The Reorganization of the European Party System

Lucio Levi
Member of WFM Council and UEF Federal Committee, Former President of UEF Italy

It is impossible to predict what the new year will bring. But it is clear that we are witnessing a crisis of the world order comparable to the Great Depression of 1929, which represented the prelude to WWII. Only thirty years ago the US and USSR celebrated their reconciliation which ended the Cold War, and Gorbachev opened  in the Soviet Union the transition toward democracy. In contradiction with this trend, today’s international relations are characterized by the revival of nationalism. Russia is regressing back to the closed society of the Soviet Union and is imposing again an authoritarian regime within its domains. These authoritarian tendencies represent a real threat for constitutional democracies, as shown by Trump’s coup d’état attempt of January 6, 2021 and Bolsonaro’s alike attempt of January 8, 2023 in Brazil. The defeat of both of them in the recent political elections and the solid international alignment which combats the Russian aggression against Ukraine shows the resilience capacity of democracies against the challenge of autocracies. The violation of the European security order has strengthened the awareness of the need of a collective response to Russia’s war but has not produced a timely foreign policy reaction nor a clear inversion of the ongoing trend. Moreover, the old privileged Franco-German relationship, on which the EU’s stability has rested, looks dangerously frayed. As there are not the conditions for starting negotiations between Ukraine and Russia, the situation is likely to remain unchanged till the European elections.

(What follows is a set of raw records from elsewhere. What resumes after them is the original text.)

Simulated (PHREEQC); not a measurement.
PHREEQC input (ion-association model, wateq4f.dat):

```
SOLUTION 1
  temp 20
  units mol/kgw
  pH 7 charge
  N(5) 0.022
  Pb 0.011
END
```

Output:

Indeed, preparation for the 2024 European elections has already started. The EU is facing a reorganisation and restructuring of its party system. The reason for this lies in the fact that, for the first time since the European election by direct universal suffrage in 1979 took place, the two parties that have governed together over the Strasbourg assembly for the last 40 years — the European People’s Party (EPP) and the Socialists and Democrats (S&D) — might not have enough votes to command a majority in the European Parliament. Italian Prime Minister and President of the European Conservatives and Reformists (ECR) Giorgia Meloni met twice with the EPP’s leader Manfred Weber in Rome as the two leaders work toward an alliance in view of the 2024 European elections, however distant the latter may appear. It is to be noted that the rapprochement between the EPP and the ECR groups should be related to the formation of a centre-right alignment with a majoritarian vocation able to win the European elections. Moreover, a similar alliance has been established in the Czech Republic with ODS, the party of the Czech Premier Petr Fiala. Weber last December during a meeting of the EPP asserted that only those who are for Europe, for Ukraine and for the rule of law are eligible as potential partners of the EPP. At the same time, the partners of the above-mentioned alliance have marked their distance from the far-right parties such as the French Rassemblement National of Marine Le Pen, the German Alternative für Deutschland and the Italian League, assembled in the Identity and Democracy (ID) group. The significance of this move is clear: it marks a step towards the integration of Brothers of Italy (the political party led by Giorgia Meloni) into the democratic framework and the coalition of centre-right political parties. Although divided internally on this option, the EPP is seeking to maintain a dominant position on the centre-right political alignment. At the same time, Weber is seeking to reach, in competition with the party of Socialists and Democrats, an agreement with Renew, the liberal group strongly influenced by Emmanuel Macron, whose commitment aims to bankrupt the EPP's and ECR's design to reach the majority in the European Parliament, to confirm von der Leyen at the top of the European Commission and defeat Metsola's candidacy to that office.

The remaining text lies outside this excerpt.